I’ve been maintaining some documentation websites for a few years, all using https, and all of them being read-only.
What are the factual pros of using https in that context, i.e. when no sensitive information is ever sent from the client to the server?
My question is fundamentally tied to the fact that every single article or opinion that I read on the subject asserts that https MUST always be used. I’d like to understand why everybody seems to agree on this.
Just to be clear: I’m not asking for opinions. I’m asking for facts, that can be backed up by articles and studies. I’m asking what https bring to websites that don’t transmit sensitive data to the server.

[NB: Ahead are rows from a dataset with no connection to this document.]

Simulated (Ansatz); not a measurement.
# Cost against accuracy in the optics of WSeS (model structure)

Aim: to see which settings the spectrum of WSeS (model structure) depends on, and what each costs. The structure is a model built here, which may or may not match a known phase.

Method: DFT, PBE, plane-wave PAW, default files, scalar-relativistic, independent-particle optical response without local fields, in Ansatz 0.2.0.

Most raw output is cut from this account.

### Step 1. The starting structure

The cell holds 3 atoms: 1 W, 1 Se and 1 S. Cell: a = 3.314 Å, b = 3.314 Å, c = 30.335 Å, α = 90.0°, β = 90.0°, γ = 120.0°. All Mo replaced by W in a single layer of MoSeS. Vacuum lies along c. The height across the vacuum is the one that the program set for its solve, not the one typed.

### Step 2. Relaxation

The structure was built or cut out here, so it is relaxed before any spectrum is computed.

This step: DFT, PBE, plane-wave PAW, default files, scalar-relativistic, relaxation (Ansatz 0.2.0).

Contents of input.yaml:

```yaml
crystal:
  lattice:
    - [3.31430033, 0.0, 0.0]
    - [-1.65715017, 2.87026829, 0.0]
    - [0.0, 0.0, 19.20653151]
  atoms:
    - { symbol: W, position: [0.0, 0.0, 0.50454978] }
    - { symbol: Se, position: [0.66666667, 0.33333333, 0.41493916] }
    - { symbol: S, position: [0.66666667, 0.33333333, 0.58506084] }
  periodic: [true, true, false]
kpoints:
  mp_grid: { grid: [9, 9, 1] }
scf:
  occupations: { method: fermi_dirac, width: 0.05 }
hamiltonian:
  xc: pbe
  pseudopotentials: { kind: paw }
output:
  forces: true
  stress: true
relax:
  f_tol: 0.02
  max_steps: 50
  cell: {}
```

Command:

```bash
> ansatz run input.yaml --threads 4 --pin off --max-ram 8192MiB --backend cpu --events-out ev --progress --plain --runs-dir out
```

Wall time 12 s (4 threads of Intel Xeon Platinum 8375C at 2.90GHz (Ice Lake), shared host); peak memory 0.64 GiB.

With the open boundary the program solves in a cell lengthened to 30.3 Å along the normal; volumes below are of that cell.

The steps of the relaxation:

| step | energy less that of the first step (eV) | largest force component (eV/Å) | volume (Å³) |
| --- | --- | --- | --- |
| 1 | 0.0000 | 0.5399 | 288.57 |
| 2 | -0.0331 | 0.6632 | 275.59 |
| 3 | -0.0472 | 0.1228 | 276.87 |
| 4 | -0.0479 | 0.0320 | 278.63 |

Even for read-only, non-sensitive websites, using HTTPS brings the following factual, documented benefits:
1. Integrity – Prevents content tampering
HTTPS ensures your site’s content can’t be altered in transit by ISPs, attackers, or proxies (e.g. injecting ads or malware).
Example: EFF report — ISPs and hotels have injected ads and tracking scripts into HTTP sites.
2. Privacy – Hides user activity
HTTPS encrypts the URL path and query params, so third parties can’t see which pages users are visiting.
Without HTTPS, anyone on the same network (Wi-Fi, ISP) can see every page request.
Source: Google Transparency Report
3. Trust – Modern browsers label HTTP as “Not Secure”
Users are warned if a site uses HTTP. This damages trust, even if the site is harmless.
Chrome, Firefox, Safari all show visible indicators or warnings for HTTP.
Google Chrome: Marking HTTP sites as “Not Secure”
4. SEO – Google ranks HTTPS sites higher
Google confirmed HTTPS is a ranking signal.
Even small SEO gains matter in competitive contexts.
Source: Google Webmaster Blog
5. HTTP/2 and newer web features require HTTPS
HTTP/2 (faster loading) is only supported with HTTPS in most browsers.
Features like Service Workers (offline support), Push API, and PWA also require HTTPS.
Summary:
Even if your site doesn’t handle sensitive data, HTTPS protects your users, improves performance and SEO, and avoids browser warnings. These are technical facts, not opinions.